Metadata–many documents have required elements which need to appear somewhere early in the
document. While there is flexibility in how they appear, we built information into
the process that by analyzing a combination of keywords, expected location, and expected
format, we were able to find much of this metadata automatically.
Form data–if all forms came precisely in the same format life would be easier, but they don't.
There are many variations of forms that might be coming; however, there are usually
identifiers somewhere on the page that allowed us to identify the form type, and allow
us to mine for expected data.
We knew we would be coming across situations that we hadn't seen before. Our design
goal was to make sure that even problem documents would get through without stopping
the systems. Such documents were marked to indicate that they were problematic and
required review, but they were not to stop the system.
Automated Document Reassembly
The XML conversion process produced valid XML to a specific USPTO DTD, but was still
missing the previously removed CWUs. The final step was to recombine all the elements
to create an XML document that incorporated all the CWUs as images linked appropriately
into the XML in their proper locations. We are able to do this because in the preprocess
step we had retained the extracted CWUs along with their original location and sizing
metadata. The OCR process we used allowed us to hold on to very detailed page geography
information, and our process was able to identify the precise text location to which
the image should be linked. The resulting XML document was fully tagged, with images
linked to the proper location, allowing full on-the-fly document reassembly, along
with all the other functionality described below.

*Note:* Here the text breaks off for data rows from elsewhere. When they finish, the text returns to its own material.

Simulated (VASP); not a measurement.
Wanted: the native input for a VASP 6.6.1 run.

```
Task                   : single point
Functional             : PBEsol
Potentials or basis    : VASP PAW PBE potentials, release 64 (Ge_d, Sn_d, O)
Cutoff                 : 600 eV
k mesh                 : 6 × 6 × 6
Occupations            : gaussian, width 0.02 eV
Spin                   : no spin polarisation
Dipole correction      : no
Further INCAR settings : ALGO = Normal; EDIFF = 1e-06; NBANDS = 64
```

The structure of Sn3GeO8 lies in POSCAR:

Automated Quality Analysis
The rule-of-thumb in the old days of paper application files was that 90% of filed
documents will never be looked at; if only we could figure out in advance which documents
they would be, we'd save a lot of file space. A similar logic applies when running
a system that will process 98% of pages correctly-the quest to identify the small
minority that will not be processed correctly becomes an obsession. Such was the case
here. We included tools in the process that allowed us to find some of these needles
in the haystack. The OCR software provided metrics on how well it thought it did,
and we worked together to determine the appropriate threshold for re-review should
that be necessary. Additionally, software identified unusual situations and potential
issues, and recorded them into log files. The approach was for the software to complete
the process of creating a valid, complete document, while identifying potential issues.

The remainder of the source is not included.